AFTER THE JANATA Dal (U), the Trinamool Congress and the Lok Janshakti (of Ram Vilas Paswan), it is now the turn of Chandrababu Naidu's Telugu Desam to openly call for the "immediate" removal of Narendra Modi from the Chief Ministership in Gujarat. The demand marks a major and sudden shift from the stand the party has been taking all along on the politically vital issue of a change of leadership in the wake of the establishment-shielded (or inspired) wanton communal killings in the State post-Godhra. Till the other day, Mr. Naidu had calculatedly downplayed the demand for Mr. Modi's ouster by projecting `restoration of peace and communal harmony' as an objective with overriding priority, and surely the Andhra Pradesh Chief Minister cannot be so naive as not to realise that Mr. Modi's exit was an essential condition for inspiring confidence in the terrorised minority community. In fact, all the reasons the TDP has presently advanced for its `oust Modi' demand already existed for quite some time now and they acquired greater weight after the damning indictments of the State administration by high-powered statutory bodies such as the National Human Rights Commission and the National Minorities Commission. But the TDP had based on its own political calculations been apparently reluctant to acknowledge them till now. That it has chosen to speak up for a regime change on the eve of the BJP's crucial national executive meeting in Goa is, however, very significant, and its view cannot be brushed aside lightly by the chief coalition partner, given the TDP's status as virtually the most critical prop to the Vajpayee Government and Mr. Naidu's own cultivated reputation for `dependability'.

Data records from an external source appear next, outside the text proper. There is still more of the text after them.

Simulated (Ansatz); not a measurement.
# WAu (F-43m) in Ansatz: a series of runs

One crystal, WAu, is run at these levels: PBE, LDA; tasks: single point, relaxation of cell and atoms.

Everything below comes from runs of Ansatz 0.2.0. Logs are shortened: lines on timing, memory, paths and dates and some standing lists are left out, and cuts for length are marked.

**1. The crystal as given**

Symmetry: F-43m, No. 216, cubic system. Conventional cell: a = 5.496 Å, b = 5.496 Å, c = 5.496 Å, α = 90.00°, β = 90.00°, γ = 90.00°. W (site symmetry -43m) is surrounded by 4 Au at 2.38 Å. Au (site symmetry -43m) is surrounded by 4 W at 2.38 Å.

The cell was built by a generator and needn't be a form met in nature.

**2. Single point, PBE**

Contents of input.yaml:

For all the patently sincere responses of the Prime Minister to the communal holocaust witnessed by Gujarat — he called it a "national shame" — and the palpable dissatisfaction in his references to the way the Modi administration has handled the situation, it is clear that the Sangh Parivar has, actively aided and abetted by the Modi regime, succeeded in pushing its own viciously divisive agenda by carrying out a well-orchestrated pogrom targeting the Muslims that rendered them "refugees in their own land". That the BJP leadership, at least a section of its hard core, feels elated at the so-called `consolidation' of the Hindu vote and wants to capitalise on it by calling an early election to the Assembly is a measure of its cynical calculations. In the immediate context, this translates into stiff resistance to forcing Mr. Modi out of office — what with the BJP president, Jana Krishnamurthi, himself openly backing him to the hilt — and into veiled threats of a `Hindu backlash', read a fresh bout of targeted violence by the VHP/Bajrang Dal elements. Small wonder then that Mr. Modi remains absolutely unfazed and unchastened and shows little inclination to mend his ways.

At a more fundamental level, Gujarat under Mr. Modi, `hailed' by the Sangh Parivar as marking yet another `successful' experiment in the laboratory of Hindutva ideology, is replete with ominous signs for the country's future as a pluralist and secular polity. Particularly worrisome are indications of the Hindutva message being internalised, even if subconsciously — and possibly due to the virulently aggressive campaign mounted by the Parivar outfits projecting the Muslims as an `enemy'. Clearly, this falls into a pattern noticeable in the ways of the BJP, both as a party and as the head of Government at the Centre; some of the other notable elements are the saffronisation of the textbooks and the encouragement — and concessions — extended to the VHP's campaign to launch the Ram temple construction. The cruel irony of it all is that the `secular' partners in the coalition have contributed not a little to it by their acquiescence if not connivance. If the Gujarat happenings have any lesson to convey, it is that the corrosion of India's secular and multi-ethnic fabric by the Hindutva forces has assumed alarming proportions and that it is time the NDA constituents became alive to the looming danger.